1956) (stating, without analysis, that the trustee possesses all of a debtorpartner's property rights in the partnership including management rights).
But see Spain v. Williams (In re Williams), 455 B.R. 485, 501-02 (Bankr. E.D. Va.
2011) (reviewing same Virginia law as in Virginia Broadband, LLC, supra, and
holding that debtor-member's noneconomic LLC interests did not become
property of the estate, only his economic interest did).

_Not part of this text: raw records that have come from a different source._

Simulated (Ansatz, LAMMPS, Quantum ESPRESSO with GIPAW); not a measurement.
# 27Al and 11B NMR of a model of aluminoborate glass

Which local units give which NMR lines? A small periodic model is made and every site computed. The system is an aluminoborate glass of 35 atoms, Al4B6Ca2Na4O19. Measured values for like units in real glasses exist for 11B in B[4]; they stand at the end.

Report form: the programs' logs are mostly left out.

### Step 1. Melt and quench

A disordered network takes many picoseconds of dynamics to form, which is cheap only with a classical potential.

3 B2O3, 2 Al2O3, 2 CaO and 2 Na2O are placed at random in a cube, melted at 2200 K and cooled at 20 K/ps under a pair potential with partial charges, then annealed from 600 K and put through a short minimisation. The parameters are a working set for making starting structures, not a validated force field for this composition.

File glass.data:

The Limited Partners argue that three California bankruptcy cases
compel a different result: Johnson v. Johnson, 1:15-cv-01793 MJS, 2016 WL
1138178, at *5 (E.D. Cal. Mar. 23, 2016); Mansdorf v. Epps, No. C 10-03036 RS,
2011 WL 13263360, at *1 (N.D. Cal. Aug. 1, 2011); and Fotouhi v. Mansdorf, 427
B.R. 798, 802 (N.D. Cal. 2010). They argue that in each case the court
considered the pertinent California statutes and determined that the partner
was automatically dissociated as a matter of law upon filing a bankruptcy
petition. The Limited Partners overstate the holdings of these cases. None
analyzed or dealt directly with the question of whether the pertinent
partnership statutes are impermissible ipso facto clauses inconsistent with
13
§ 541(c)(1). They simply made blanket statements on what apparently was an
unopposed fact about a partner's dissociation. As a result, we find these cases
distinguishable and of little use in our analysis of this issue.6 The Limited
Partners cite no other relevant cases to support their position.
The Limited Partners further assert that cases involving LLCs are
neither on point nor controlling. Regrettably, there is a dearth of case law
dealing squarely with this issue involving partnerships, limited or otherwise.
The vast majority involve LLCs. However, for our purposes here, this is a
distinction without a difference. In the above cases, virtually every court
determined that similar state law or contractual provisions terminating an
LLC member's management interest due solely to a bankruptcy filing ran
afoul with § 541(c)(1) and were preempted by the Bankruptcy Code. We see
no logical reason why the result should be any different in a partnership case.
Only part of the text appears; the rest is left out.